However, we prefer to say that there are numerous opportunities for the collective when designing in the context of favelas. Apart from the structural challenges, which exceed the scope of our practice, we perceive that overcoming obstacles can occur through the exchange of knowledge between residents and professionals from various disciplines who can contribute, in a "two-way street," their expertise.

A synthesis of the learnings is encapsulated in the form of the film Where Will You Live in 2050?, produced in 2017 by Fernando Maculan upon an invitation from CASACOR Minas for a series of lectures on the theme Architecture for Non-Architects. The title question was made to residents and visitors of the Serra favela and brought to light a series of positive perspectives on the way of life in the peripheries and what these communities have to teach other parts of the city, such as the value attributed to property usage, the shared management by residents, cooperation in collective efforts for housing construction, the true sense of community, the unique relationship with the landscape, and the growing awareness that the favela has its values and identities.

SM: Centro Cultural Lá da Favelinha was the first project of LEVANTE and the result of a multidisciplinary effort. Is this an approach you seek to bring to projects with other programs?
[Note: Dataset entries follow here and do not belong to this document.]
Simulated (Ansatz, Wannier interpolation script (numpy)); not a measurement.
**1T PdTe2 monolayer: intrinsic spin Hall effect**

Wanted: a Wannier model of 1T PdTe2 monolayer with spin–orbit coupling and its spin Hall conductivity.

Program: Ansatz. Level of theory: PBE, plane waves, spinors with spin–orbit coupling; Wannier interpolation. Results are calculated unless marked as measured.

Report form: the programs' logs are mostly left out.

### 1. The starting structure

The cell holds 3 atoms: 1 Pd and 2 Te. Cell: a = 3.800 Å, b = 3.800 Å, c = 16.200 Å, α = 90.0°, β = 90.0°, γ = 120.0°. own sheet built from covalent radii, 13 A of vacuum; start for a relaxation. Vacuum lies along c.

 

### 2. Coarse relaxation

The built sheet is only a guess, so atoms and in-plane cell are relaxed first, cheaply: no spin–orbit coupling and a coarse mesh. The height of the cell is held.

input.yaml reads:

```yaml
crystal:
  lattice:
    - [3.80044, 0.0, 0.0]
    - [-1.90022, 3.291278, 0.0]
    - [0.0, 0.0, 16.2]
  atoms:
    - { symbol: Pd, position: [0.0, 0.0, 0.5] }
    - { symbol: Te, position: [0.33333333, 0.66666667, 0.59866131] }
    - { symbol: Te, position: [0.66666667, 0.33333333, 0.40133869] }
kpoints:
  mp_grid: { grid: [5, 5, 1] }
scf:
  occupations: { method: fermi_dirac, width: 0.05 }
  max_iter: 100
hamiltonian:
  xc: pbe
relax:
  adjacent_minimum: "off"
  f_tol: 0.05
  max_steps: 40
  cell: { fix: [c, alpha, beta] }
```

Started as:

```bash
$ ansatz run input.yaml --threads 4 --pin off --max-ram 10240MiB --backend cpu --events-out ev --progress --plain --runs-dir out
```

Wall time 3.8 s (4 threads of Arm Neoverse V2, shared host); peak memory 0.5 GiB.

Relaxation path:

CL: Centro Cultural Lá da Favelinha encompassed, from conception to post-occupation, a complex and integrated action. Alongside the architecture team, lighting, landscaping, structural consulting, and art professionals contributed voluntarily. Our work also involved forming a network of suppliers and direct supporters, who contributed with donations of materials and services for the construction, such as Construtora UNI and the crowdfunding campaign called Levante Favelinha, which raised one hundred and twenty thousand reais.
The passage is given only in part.